But primarily, Fr. Camacho’s goal is integration and unity between the Hispanic faithful and the non-Hispanic faithful as both move together toward a shared future.
“My vision is to have parishes that fully integrate and include their Hispanic members into the life of the parishes at all levels,” Fr. Camacho said. “There are 34 parishes with Hispanic ministry in our archdiocese. My dream is that those parishes and others that will start are fully multicultural in our archdiocese. We want to see fully integrated communities that are a testimony to the Gospel of Christ.”
Parishes with different language groups “cannot be divided,” he added.
“The Hispanic community cannot go in one direction and the English-speaking community in another. That’s not a testimony of the Gospel,” said Fr. Camacho. “A Gospel-driven parish is the one that integrates all its members with all their gifts and talents.”
This task, said Fr. Camacho, will be “hard, but not impossible. We just need to listen, learn and communicate well to each other. We need also to work on helping our brothers and sisters in Christ to feel part of the parish — not just welcome, but part of it. We must work to empower our Hispanic faithful so that they move from feeling welcome to belonging and from belonging to ownership. That will be the climax of Hispanic ministry in a parish.”
Fr. Camacho was born in Colombia, and grew up on a coffee farm. With a devout mother and several priests in his family, it was inevitable that he would be encouraged to discern a priestly vocation — but the advice “fell on my deaf teenager ears,” said Fr. Camacho, until after high school, when he met a group of members of the Racine-based Community of St. Paul.
“I fell in love with the idea of serving the poor and working in precarious places with the marginalized,” he said. He joined the community and traveled to the Dominican Republic as a missionary and after several years of discernment, decided to pursue the priesthood. He was ordained 11 years ago.

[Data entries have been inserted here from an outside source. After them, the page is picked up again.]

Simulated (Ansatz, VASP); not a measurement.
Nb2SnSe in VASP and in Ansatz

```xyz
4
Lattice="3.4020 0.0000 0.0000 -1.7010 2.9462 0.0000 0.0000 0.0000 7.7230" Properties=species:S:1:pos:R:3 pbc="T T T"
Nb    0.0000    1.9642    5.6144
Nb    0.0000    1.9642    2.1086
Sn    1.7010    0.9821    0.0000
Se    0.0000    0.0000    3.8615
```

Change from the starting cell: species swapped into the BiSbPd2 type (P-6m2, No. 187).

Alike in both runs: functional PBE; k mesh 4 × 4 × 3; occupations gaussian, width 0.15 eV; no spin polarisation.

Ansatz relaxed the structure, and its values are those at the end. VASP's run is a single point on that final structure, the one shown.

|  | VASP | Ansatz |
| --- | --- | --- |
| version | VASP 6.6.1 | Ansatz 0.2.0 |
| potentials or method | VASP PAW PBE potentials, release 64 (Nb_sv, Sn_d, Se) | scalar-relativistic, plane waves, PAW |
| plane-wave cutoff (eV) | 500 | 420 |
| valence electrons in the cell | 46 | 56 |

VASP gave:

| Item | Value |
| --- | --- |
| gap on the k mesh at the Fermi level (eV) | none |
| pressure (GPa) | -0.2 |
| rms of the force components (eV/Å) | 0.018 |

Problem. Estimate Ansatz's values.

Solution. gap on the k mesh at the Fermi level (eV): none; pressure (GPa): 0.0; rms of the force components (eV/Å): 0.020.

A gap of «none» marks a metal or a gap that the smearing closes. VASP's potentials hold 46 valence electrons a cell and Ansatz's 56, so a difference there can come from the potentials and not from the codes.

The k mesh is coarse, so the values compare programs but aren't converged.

One particularly formative experience so far in his life as a priest has been his seven years of service at the Archdiocese of Milwaukee’s sister parish, La Sagrada Familia in the Dominican Republic.
“One of my main focuses down there was to integrate the Haitian Catholics into the parish with the richness of their culture,” he said, adding that he learned their language to be able to celebrate bilingual Masses on holy days with both the Dominicans and Haitians.
Ministering to both of these ethnic groups required him to deftly maneuver cultural tensions, he recalled.
“I learned that one must be sensitive to all parties. Integration and inclusion in a parish takes time. It is a process in which you want to be mindful of the uniqueness of each ethnic group to be able to bring them together in the parish. You do not want to alienate people,” he said.
This is exactly the kind of “equilibrium” he wants to help pastors work on in the Archdiocese of Milwaukee.
“We do not want to alienate anyone,” he said. “The house of the Lord is for all.”